Saudi Arabia began airstrikes in Yemen last week, a move that has enormous ramifications around the world, not just the region, particularly in the ways it will affect the commodity markets in the UK. Oil spiked 5% on the news, the most in a month. This article shall look at the reasons why this will affect us, the rationale behind Saudi Arabia’s decision, and the future scenarios in store for oil given the current situation.
Yemen is of great strategic importance to the global oil and gas world, not because it is a major producer, but because it is quite the opposite. Yemen is the 32nd biggest exporter in the world and 16th for liquid natural gas. Its oil and gas production have been in strong decline in the last few years, which can be argued is part of the reason for the unrest. A significant portion of Europe’s supply of oil and liquid natural gas shipments pass through the Bab-el-Mandeb strait, the 18 mile wide body of water between Yemen and the African continent through which ships pass to and from the Suez Canal.

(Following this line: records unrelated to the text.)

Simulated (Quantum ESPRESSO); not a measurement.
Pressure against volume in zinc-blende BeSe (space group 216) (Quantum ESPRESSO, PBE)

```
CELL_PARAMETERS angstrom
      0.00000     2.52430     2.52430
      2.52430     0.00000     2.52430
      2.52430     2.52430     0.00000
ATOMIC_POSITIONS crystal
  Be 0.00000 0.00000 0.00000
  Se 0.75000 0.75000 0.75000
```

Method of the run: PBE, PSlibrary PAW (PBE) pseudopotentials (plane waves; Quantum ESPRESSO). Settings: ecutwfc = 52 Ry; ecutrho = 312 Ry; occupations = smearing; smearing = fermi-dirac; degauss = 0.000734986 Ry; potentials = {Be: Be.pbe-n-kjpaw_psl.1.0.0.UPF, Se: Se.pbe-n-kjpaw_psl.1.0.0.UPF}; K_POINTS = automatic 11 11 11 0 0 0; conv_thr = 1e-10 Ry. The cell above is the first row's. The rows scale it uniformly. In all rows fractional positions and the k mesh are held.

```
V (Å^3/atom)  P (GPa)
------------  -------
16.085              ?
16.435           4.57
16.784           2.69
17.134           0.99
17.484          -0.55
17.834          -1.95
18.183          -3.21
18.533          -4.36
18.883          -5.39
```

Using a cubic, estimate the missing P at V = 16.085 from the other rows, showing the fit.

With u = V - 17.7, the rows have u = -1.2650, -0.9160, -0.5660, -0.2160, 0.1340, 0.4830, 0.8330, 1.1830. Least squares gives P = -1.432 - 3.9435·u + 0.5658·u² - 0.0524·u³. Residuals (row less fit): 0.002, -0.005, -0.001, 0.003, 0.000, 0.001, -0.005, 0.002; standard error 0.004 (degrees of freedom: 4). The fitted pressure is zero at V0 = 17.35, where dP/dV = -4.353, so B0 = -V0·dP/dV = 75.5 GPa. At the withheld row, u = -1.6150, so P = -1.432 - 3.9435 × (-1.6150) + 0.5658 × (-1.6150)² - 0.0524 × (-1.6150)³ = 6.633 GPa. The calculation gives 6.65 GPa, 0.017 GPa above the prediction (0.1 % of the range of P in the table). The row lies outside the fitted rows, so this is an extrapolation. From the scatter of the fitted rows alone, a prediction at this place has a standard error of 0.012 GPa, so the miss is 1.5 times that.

Any disruption to the daily supply chain through the strait can cause supply shortages and prices rises. The alternative route is to go south around the Cape of Good Hope in South Africa, however, this would make the journey twice as long. As this presents a possibility of disruption, the markets have rallied. Welcomed by many producers, the price of oil rose by over 4.7% that week, the biggest gain in the month.
Why have Saudi and some of its allies joined forces in conducting airstrikes? There is a significant concern that it is Iran who is backing the rebels and is trying to gain influence in the region, a theory that they strongly dismiss. Saudi’s are staunch opposers of Iran and will do anything to stop Iranian influence or growth, the battles in Yemen are seen to be a proxy war with Iran.
Views on the airstrikes are mixed, many in the Middle East have supported them, but the foreign policy chiefs of Lebanon, China, Russia, and the EU have all stated that air strikes are not the solution. Indeed, history has taught us that airstrikes aren’t particularly effective and that a focus on economic prosperity is the way to go as it creates stability. Despite this, there is still a strong likelihood of Saudi troops invading Yemen. To date, there has been no record of Saudi Arabia using its military directly. Usually, threats to cut financial aid or the supply of oil to a region were enough in the past, ground invasion certainly sends a strong sentiment.
Along with the situation in Yemen, the US, EU, and Iran could do without the negative attention coming from speculation regarding the airstrikes. Iran is very close to having its economic sanctions lifted, with discussions taking place presently in Switzerland to discuss terms. The Russian gas reliant EU could also do with Iranian sanctions being lifted as Iran has some of the largest gas deposits in the world but is not allowed to get them out of the ground. Calls to initiate pipelines carrying Iranian gas to the EU in order to decrease reliance on Russia are very viable and only possible if the deal in Switzerland works
What does this mean for oil prices in the medium term? There has been much speculation of oil going down to $20/barrel or lower. This is based on the continuing surge of oil being placed into storage as demand continues to dwindle. Oil in US storage facilities has reached record highs. Due to this, many US oil companies have defaulted on their debt repayments, and, despite the US oil producers folding month on month with a near 50% drop in rig counts, oil prices keep going down.
The renewed volatility in the Middle East, one of the previous drivers for rising oil prices, has now caused prices to increase again. Depending on how long airstrikes continue and if troops are sent into the area, there will be a direct impact on how long the price of oil will continue to rise. It is in the oil producers’ interests that the airstrikes continue as this will mean a rise in oil prices. The fact that nearly all the oil producers in the region are for airstrikes and Yemeni rebels have no real capability to disrupt supplies poses questions to be asked regarding the real motive of the strikes.
Overall, new tensions in the Middle East are not good news no matter the perspective. The only winners in this are the oil producers who may have a short term rise in profitability, but the price of oil would quickly withdraw once supply concerns have been subdued. The global oversupply, as well as Iranian sanctions potentially being lifted, will ensure oil remains low for the time being. Should any disruption threat occur, only then we will see the spike.